The data used in this tutorial is available from your account once you start a new project. We invite you to try out the different steps as you read the tutorial. The tutorial is meant to be a quick of the overview of the process; additional information are available on each page on the "How To" button on top.

Tutorial

1. Upload/select your "source" and "reference" files

The source file is a the file for which you want to add information. The reference file is the file from which you want to get the information. You may select the tutorial data from the "public files" button. You can use files you previously uploaded by clicking "Use my previous files".

Upload process

2. Match columns

You select the columns that contain similar data and that can be used to match the source with the reference.

Column matching process

3. Labelling (optional)

You are asked to find a match for the row of the "source" that is shown, among a list of proabable matching rows from the "reference" file. You may add "temporary filters" to help find an individual row of the source. You may also add permanent filters to restrict the reference file for all matches.

3.1 Labelling: identifying matching rows

The first row is the data from the "source". The following rows are from the "referential". Click on a row from the "referential" to identify it as a match for the "source" row being displayed. Press "None of the above" if you find no valid result.

Labelling process

3.2 Adding temporary filters (word search)
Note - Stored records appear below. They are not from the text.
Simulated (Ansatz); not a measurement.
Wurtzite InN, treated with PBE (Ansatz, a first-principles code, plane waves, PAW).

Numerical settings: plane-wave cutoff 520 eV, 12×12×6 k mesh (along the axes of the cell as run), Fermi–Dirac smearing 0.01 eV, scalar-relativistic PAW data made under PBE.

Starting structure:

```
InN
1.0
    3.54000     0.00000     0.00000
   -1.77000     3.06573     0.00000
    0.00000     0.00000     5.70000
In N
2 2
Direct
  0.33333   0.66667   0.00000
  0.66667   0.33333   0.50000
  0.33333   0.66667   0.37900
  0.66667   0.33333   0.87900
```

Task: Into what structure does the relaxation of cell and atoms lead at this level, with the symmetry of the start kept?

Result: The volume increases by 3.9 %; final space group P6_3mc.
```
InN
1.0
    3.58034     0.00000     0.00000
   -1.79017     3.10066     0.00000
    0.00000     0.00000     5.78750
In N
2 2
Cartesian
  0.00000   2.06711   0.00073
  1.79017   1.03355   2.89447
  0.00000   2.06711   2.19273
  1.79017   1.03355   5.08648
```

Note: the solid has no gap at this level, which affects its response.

If you are having trouble finding the match in the proposed list, you can search for specific terms in the "referential". To do so, click on any word of the source to add it as a filter.

Labelling process

3.3 Adding permanent filters

Sometimes, all the elements of the source may be contained in a subset of rows of the "referential" that can be identified by a specific value or presence of a word in a column. Sometimes, you know that the presence of a word in the referentials means there is certainly no possible match. In both cases, you can use permanent filters (include or exclude) to reduce the number of rows of the referential to search in and improve the matching speed and quality.

Labelling process

4. Manually set linking parameters (optional/advanced)

You can manually define or tweak (if you did 3.Labelling) the linking parameters. This requires a good understanding of the process and is not recommended for first time users.

5. Review results

This last page allows you to review the results of matching and correct them directly in the interface. The corrections will be reflected in the downloaded file and can also be used as additional labels for a re-run of linking.

Reading results

5.1 Correct your results

Press the thumbsup button to confirm a result is valid, or thumbsdown to mark it as wrong. Press the chevron to view more probable options and replace the match that was found by the machine.

Review process

5.2 Download your file

You may choose the output format of your file, as well as the results you want being included (confirmed matches, probable matches, all matches found...)

Download process

That's it !

If you still have doubts, don't worry, each page has a "How To" button with details on how to use it.